When “Natasha, Pierre and the Great Comet of 1812” hit the Great White Way, audiences immediately noticed three things about its ensemble: It was one of the most diverse on Broadway; many performers were singing, dancing, and playing an instrument; and every role required an almost superhuman amount of energy. It was an Artios Award–nominated effort from casting team Benton Whitley and Duncan Stewart, and it’s indicative of what they’re doing in theater with their casting company, Stewart/Whitley, today.
Where do you look for talent?
Duncan Stewart: We want to go the extra mile, turn over every rock, and find every talent that lies in all those places you wouldn’t ordinarily look. We take that approach to every show we do, so you’ll find us at places like those in the East Village where people act and sing their heart out and get coins tossed at them.

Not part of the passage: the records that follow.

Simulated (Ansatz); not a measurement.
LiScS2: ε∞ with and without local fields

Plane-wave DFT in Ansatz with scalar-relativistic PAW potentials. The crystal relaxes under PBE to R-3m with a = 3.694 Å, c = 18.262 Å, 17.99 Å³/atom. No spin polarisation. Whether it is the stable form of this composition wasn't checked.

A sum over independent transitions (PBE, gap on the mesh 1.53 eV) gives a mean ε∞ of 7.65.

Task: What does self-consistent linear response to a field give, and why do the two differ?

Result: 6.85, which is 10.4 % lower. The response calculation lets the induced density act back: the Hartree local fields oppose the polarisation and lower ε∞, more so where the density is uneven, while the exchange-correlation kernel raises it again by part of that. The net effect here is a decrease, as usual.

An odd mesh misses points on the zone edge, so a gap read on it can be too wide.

Benton Whitley: Our office is only a little more than six years old, so we don’t have decades’ worth of files. We’re building our files and we’re making new relationships. We need to cultivate our network and continue to bring new players to projects because we’re always out looking for talent.
What is a common mistake actors make in your audition room?
DS: I want someone who surprises me. Make a choice, whether it’s right or wrong, and have a point of view. If you’re trying to guess what we’re wanting, it’s game over. BW: For me, the definition of talent is executing skills with confidence. I see incredibly talented people come in the room [who] lack confidence, which makes any audition unappealing. Confidence is magnetic and captivating. Figure out what it is that you have to offer and why you’re sharing it.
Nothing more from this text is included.